We also determined moment tensors for five of the largest aftershocks with a previously reported technique63. Only these five events had sufficient signal-to-noise ratios at long periods to be thus inverted. We required the solutions to be deviatoric, and used the period band between 15 and 35 s. The epicentres for these events were fixed to their catalogue position, and inversions with different trial centroid depths were performed. The trial depth with the lowest misfit solution was then chosen as the optimal centroid depth. All five aftershocks show low-angle thrust mechanisms, and their depths are situated close to the plate interface as defined previously58, giving us confidence that the aftershock seismicity is indeed situated on the plate interface. Since moment tensor inversion is less dependent on event–station geometry than hypocentral location, these centroid depths should be more reliable than the ones from the event catalogue. The aftershocks sequence is characterized by a rapid decay in the number of events (Supplementary Fig. 6).

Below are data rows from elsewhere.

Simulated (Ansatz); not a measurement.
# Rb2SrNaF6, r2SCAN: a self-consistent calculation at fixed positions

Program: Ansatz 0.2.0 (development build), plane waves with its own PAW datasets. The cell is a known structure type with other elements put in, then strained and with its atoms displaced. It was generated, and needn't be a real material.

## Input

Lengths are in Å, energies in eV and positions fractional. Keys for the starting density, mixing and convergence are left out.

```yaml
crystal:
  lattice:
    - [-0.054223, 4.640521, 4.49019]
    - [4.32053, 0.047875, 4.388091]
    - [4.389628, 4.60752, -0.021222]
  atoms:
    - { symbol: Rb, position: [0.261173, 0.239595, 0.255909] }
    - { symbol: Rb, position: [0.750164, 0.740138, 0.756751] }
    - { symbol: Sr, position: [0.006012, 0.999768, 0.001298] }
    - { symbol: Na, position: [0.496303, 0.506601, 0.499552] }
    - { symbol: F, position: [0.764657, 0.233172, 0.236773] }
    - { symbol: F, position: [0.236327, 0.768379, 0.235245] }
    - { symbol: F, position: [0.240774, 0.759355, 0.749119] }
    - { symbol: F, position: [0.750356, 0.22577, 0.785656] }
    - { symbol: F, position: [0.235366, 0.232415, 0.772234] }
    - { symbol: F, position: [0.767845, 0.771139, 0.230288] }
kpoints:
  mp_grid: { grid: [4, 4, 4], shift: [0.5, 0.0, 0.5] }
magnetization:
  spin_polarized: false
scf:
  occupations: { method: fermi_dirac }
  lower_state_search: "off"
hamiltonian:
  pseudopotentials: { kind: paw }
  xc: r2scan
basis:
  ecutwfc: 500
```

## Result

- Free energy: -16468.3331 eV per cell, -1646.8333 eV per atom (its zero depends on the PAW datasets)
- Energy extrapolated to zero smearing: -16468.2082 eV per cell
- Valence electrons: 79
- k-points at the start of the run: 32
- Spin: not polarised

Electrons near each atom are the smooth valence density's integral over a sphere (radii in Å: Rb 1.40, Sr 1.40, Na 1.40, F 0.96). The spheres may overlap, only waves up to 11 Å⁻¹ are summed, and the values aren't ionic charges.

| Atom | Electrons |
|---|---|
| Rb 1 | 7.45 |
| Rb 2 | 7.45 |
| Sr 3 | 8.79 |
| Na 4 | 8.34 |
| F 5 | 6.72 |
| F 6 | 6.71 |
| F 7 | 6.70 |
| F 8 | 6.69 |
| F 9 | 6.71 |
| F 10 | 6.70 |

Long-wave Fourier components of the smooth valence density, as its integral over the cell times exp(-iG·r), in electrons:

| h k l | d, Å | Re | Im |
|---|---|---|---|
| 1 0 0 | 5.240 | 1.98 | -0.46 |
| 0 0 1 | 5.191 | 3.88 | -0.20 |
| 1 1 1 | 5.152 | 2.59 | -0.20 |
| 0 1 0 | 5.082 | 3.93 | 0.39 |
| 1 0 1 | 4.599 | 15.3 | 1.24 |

### Multichannel seismic reflection data

Multichannel seismic reflection data were acquired offshore of Guafo Island during the SPOC using R/V Sonne in 2000/2001. (Supplementary Fig. 7). The signals for the seismic reflection experiment were generated by a tuned set of 20 air guns with a total volume of 51.2 l. The multichannel seismic reflection data were analysed using standard processing, including re-binning, normal move out correction, stacking, deconvolution and post-stack time migration. A predictive deconvolution with two gates, for the shallow sedimentary events and the deeper crustal events, was applied before the stack.

A space and time variant frequency filter prior to a post-stack migration completed the processing flow64. The seismic recording system is characterized by a record length of 14,332 ms, a sampling rate of 4 ms, and a LC-Filter of 3 Hz. The shots were triggered in time intervals of 60 s on full minutes UTC. At a speed of 5 knots that results in a shot point distance of 154 m. A constant hydrophone spacing of 25 m (108 channels) was chosen for the seismic processing, resulting in a common mid-point distance of 12.5 m and a maximum fold of 27 (ref. 64). Results of the seismic reflection processing are used to characterize the depth-varying structural features (Supplementary Fig. 7). A reflective zone shows the upper limit of the continental basement, which defines the lower limits of a sedimentary basin. Guafo Island lies in the centre of this forearc basin, which has a sediment thickness of ~750 m at its depocentre (Fig. 2b).

### Mechanical modelling

The purpose of this model is to estimate the spatiotemporal evolution of stress build-up along the seismogenic zone, and its relationship to the lag time between the 1960 and 2016 earthquakes. We performed 3D geomechanical simulations using the PyLith software65. Our model consists of an elastic downgoing slab (oceanic plate) and an upper crustal unit (overriding continental plate) that sit on top of oceanic and continental asthenospheric units, respectively (Supplementary Fig. 8). We specified a Young's modulus of 100, 120 and 160 GPa, for the continental, oceanic and mantle layers, respectively28. The Poisson’s ratio was set to 0.265 and 0.30 for the continental and oceanic crusts66, respectively.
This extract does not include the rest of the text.